From 87ca607fd4d4b44b22d84b7fdb2c88cec3287dc8 Mon Sep 17 00:00:00 2001
From: Tomoaki Teshima <teshima@exvision.co.jp>
Date: Wed, 3 Aug 2016 16:53:52 +0900
Subject: [PATCH] brush up convertFp16   * raise an error when wrong bit depth
 passed   * raise an build error when wrong depth is specified for
 cvtScaleHalf_   * remove unnecessary safe check in cvtScaleHalf_   * use
 intrinsic instead of direct pointer access   * update the explanation

---
 modules/core/include/opencv2/core.hpp |  5 ++--
 modules/core/src/convert.cpp          | 38 +++++++++++----------------
 2 files changed, 18 insertions(+), 25 deletions(-)
diff --git a/modules/core/include/opencv2/core.hpp b/modules/core/include/opencv2/core.hpp
index d94b67877..88b06f391 100644
--- a/modules/core/include/opencv2/core.hpp
+++ b/modules/core/include/opencv2/core.hpp
@@ -526,8 +526,9 @@ CV_EXPORTS_W void convertScaleAbs(InputArray src, OutputArray dst,
 
 /** @brief Converts an array to half precision floating number.
 
-convertFp16 converts FP32 to FP16 or FP16 to FP32.  The input array has to have type of CV_32F or
-CV_16S to represent the bit depth.  If the input array is neither of them, it'll do nothing.
+This function converts FP32 (single precision floating point) from/to FP16 (half precision floating point).  The input array has to have type of CV_32F or
+CV_16S to represent the bit depth.  If the input array is neither of them, the function will raise an error.
+The format of half precision floating point is defined in IEEE 754-2008.
 
 @param src input array.
 @param dst output array.
diff --git a/modules/core/src/convert.cpp b/modules/core/src/convert.cpp
index f6178d2bc..dc974505e 100644
--- a/modules/core/src/convert.cpp
+++ b/modules/core/src/convert.cpp
@@ -4547,20 +4547,7 @@ static short convertFp16SW(float fp32)
 
 // template for FP16 HW conversion function
 template<typename T, typename DT> static void
-cvtScaleHalf_( const T* src, size_t sstep, DT* dst, size_t dstep, Size size)
-{
-    sstep /= sizeof(src[0]);
-    dstep /= sizeof(dst[0]);
-
-    for( ; size.height--; src += sstep, dst += dstep )
-    {
-        int x = 0;
-
-        for ( ; x < size.width; x++ )
-        {
-        }
-    }
-}
+cvtScaleHalf_( const T* src, size_t sstep, DT* dst, size_t dstep, Size size);
 
 template<> void
 cvtScaleHalf_<float, short>( const float* src, size_t sstep, short* dst, size_t dstep, Size size)

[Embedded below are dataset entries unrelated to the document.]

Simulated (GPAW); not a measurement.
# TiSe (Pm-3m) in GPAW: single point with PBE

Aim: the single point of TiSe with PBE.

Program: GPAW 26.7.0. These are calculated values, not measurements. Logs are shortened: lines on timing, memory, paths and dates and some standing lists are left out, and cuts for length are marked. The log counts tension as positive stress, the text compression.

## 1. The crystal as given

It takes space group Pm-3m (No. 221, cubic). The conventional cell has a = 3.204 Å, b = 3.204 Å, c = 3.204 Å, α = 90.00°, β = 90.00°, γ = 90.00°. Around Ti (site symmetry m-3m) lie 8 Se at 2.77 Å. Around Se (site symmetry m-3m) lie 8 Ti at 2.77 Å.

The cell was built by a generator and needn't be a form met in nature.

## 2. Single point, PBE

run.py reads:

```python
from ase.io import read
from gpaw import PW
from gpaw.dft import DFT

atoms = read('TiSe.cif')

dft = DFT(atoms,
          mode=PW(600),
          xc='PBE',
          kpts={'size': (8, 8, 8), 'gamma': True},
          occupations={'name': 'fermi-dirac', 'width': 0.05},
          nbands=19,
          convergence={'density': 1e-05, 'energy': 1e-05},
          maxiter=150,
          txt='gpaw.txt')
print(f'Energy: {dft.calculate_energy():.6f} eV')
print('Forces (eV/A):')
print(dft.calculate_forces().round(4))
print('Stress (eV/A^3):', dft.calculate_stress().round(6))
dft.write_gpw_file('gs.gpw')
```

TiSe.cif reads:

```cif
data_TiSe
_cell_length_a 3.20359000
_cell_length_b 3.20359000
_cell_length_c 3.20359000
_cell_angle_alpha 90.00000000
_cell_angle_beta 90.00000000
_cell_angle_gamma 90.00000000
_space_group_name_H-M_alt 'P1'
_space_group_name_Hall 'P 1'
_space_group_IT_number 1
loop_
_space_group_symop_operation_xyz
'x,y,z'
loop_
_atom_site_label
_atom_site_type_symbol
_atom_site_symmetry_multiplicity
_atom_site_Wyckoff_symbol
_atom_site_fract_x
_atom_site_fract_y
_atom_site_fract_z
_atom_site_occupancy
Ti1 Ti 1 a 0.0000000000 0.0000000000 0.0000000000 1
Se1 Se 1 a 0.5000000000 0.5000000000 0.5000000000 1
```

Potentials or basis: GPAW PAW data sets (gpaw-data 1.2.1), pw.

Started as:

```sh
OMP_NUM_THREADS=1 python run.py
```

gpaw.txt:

@@ -4574,23 +4561,25 @@ cvtScaleHalf_<float, short>( const float* src, size_t sstep, short* dst, size_t
         {
             int x = 0;
 
-            if ( ( (intptr_t)dst & 0xf ) == 0 && ( (intptr_t)src & 0xf ) == 0 )
+#if defined(__x86_64__) || defined(_M_X64) || defined(_M_IX86) || defined(i386)
+            if ( ( (intptr_t)dst & 0xf ) == 0 )
+#endif
             {
 #if CV_FP16
                 for ( ; x <= size.width - 4; x += 4)
                 {
 #if defined(__x86_64__) || defined(_M_X64) || defined(_M_IX86) || defined(i386)
-                    __m128 v_src = _mm_load_ps(src + x);
+                    __m128 v_src = _mm_loadu_ps(src + x);
 
                     __m128i v_dst = _mm_cvtps_ph(v_src, 0);
 
                     _mm_storel_epi64((__m128i *)(dst + x), v_dst);
 #elif defined __GNUC__ && (defined __arm__ || defined __aarch64__)
-                    float32x4_t v_src = *(float32x4_t*)(src + x);
+                    float32x4_t v_src = vld1q_f32(src + x);
 
                     float16x4_t v_dst = vcvt_f16_f32(v_src);
 
-                    *(float16x4_t*)(dst + x) = v_dst;
+                    vst1_f16((float16_t*)(dst + x), v_dst);
 #else
 #error "Configuration error"
 #endif
@@ -4628,7 +4617,9 @@ cvtScaleHalf_<short, float>( const short* src, size_t sstep, float* dst, size_t
         {
             int x = 0;
 
-            if ( ( (intptr_t)dst & 0xf ) == 0 && ( (intptr_t)src & 0xf ) == 0 && checkHardwareSupport(CV_CPU_FP16) )
+#if defined(__x86_64__) || defined(_M_X64) || defined(_M_IX86) || defined(i386)
+            if ( ( (intptr_t)src & 0xf ) == 0 )
+#endif
             {
 #if CV_FP16
                 for ( ; x <= size.width - 4; x += 4)
@@ -4638,13 +4629,13 @@ cvtScaleHalf_<short, float>( const short* src, size_t sstep, float* dst, size_t
 
                     __m128 v_dst = _mm_cvtph_ps(v_src);
 
-                    _mm_store_ps((dst + x), v_dst);
+                    _mm_storeu_ps(dst + x, v_dst);
 #elif defined __GNUC__ && (defined __arm__ || defined __aarch64__)
-                    float16x4_t v_src = *(float16x4_t*)(src + x);
+                    float16x4_t v_src = vld1_f16((float16_t*)(src + x));
 
                     float32x4_t v_dst = vcvt_f32_f16(v_src);
 
-                    *(float32x4_t*)(dst + x) = v_dst;
+                    vst1q_f32(dst + x, v_dst);
 #else
 #error "Configuration error"
 #endif
@@ -4761,7 +4752,7 @@ static void cvtScaleAbs##suffix( const stype* src, size_t sstep, const uchar*, s
 static void cvtScaleHalf##suffix( const stype* src, size_t sstep, const uchar*, size_t, \
 dtype* dst, size_t dstep, Size size, double*) \
 { \
-    cvtScaleHalf##_<stype,dtype>(src, sstep, dst, dstep, size); \
+    cvtScaleHalf_<stype,dtype>(src, sstep, dst, dstep, size); \
 }
 
 #define DEF_CVT_SCALE_FUNC(suffix, stype, dtype, wtype) \
@@ -5153,6 +5144,7 @@ void cv::convertFp16( InputArray _src, OutputArray _dst)
         ddepth = CV_32F;
         break;
     default:
+        CV_Error(Error::StsUnsupportedFormat, "Unsupported input depth");
         return;
     }